In Ostrem's first count, he seeks a declaratory judgment that the personal guaranty is not valid. He alleges that the personal guaranty purports to make him liable for amounts due on the “Loan.” The term “Loan” is defined as the loan made “[p]ursuant to a credit agreement” between Imperial and the trust and “evidenced by the Secured Promissory Note.” Ostrem alleges no documents exist with these titles or substance, so the personal guaranty purports to hold him liable for a loan that does not exist. Viewing the allegations in the light most favorable to Ostrem, we conclude the facts pled in Ostrem's first count inform PrideCo of the incident underlying the claim and the claim's general nature. See id. at 354. Accordingly, the facts pled are sufficient to survive PrideCo's motion to dismiss.

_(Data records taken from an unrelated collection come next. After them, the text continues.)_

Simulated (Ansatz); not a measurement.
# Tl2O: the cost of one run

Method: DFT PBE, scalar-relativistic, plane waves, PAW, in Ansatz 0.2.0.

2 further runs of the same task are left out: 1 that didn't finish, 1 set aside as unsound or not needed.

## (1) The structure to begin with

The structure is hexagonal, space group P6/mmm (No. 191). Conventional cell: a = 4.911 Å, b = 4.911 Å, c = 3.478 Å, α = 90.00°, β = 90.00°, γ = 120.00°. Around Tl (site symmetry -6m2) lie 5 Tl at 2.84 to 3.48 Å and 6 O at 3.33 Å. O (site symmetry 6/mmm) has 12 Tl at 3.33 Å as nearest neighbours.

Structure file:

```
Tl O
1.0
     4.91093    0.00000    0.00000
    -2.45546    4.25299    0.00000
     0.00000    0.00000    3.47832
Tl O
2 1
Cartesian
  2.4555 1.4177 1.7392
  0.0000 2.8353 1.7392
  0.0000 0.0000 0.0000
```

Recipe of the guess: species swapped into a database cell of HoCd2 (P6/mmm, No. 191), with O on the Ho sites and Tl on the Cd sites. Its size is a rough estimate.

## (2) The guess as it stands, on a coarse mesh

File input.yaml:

In Ostrem's second count, he seeks a declaratory judgment. Ostrem alleges under Georgia law the doctrine of in pari delicto precludes “a party from enforcing a contract where the contract was based on fraudulent conduct and the party seeking to enforce it is equally or more blameworthy than the party it is seeking to enforce the contract against.” He then alleges Imperial engaged in a scheme to defraud Aviva, the personal guaranty is part of the fraudulent scheme, and PrideCo, as a part of the fraudulent scheme, should be precluded from enforcing the personal guaranty. Viewed in the light most favorable to Ostrem, the facts pled satisfy the requirement they inform PrideCo of the incident giving rise to the claim and inform PrideCo of the claim's general nature. We conclude the allegations made in Ostrem's second count are sufficient to survive a motion to dismiss.
In Ostrem's third count, he alleges that Imperial, David, Kobernusz, and Finance for Life entered into a conspiracy to defraud Aviva into issuing a life insurance policy. Ostrem alleges the defendants made several misrepresentations to him and he relied on those misrepresentations. Ostrem seeks to have the personal guaranty rescinded because it was procured by misrepresentation. Ostrem's petition meets the minimal requirement that it informs PrideCo of the incident or incidents giving rise to the claim and the general nature of the claim. Therefore the facts pled in Ostrem's third count are sufficient to survive a motion to dismiss. Accordingly, we reject PrideCo's assertion that the district court's ruling should be affirmed on alternative grounds.
We conclude a rule that mechanically imputes the jurisdictional contacts of an assignor to its assignee would violate due process. Nevertheless, under the circumstances of this case, we conclude PrideCo's own contacts with Iowa, based on the contractual relationships it chose to assume by assignment from Imperial, are sufficient to subject PrideCo to personal jurisdiction in Iowa. Accordingly, PrideCo did have the required minimum contacts to support the exercise of personal jurisdiction. Further, we do not affirm the district court's ruling on alternative grounds.4 We reverse and remand for further proceedings.
REVERSED AND REMANDED.
1. On October 26, 2007, Imperial assigned part of its interest to Sovereign Life Financing, LLC. For purposes of clarity, “Imperial” will refer to both Imperial and Sovereign Life Financing, LLC.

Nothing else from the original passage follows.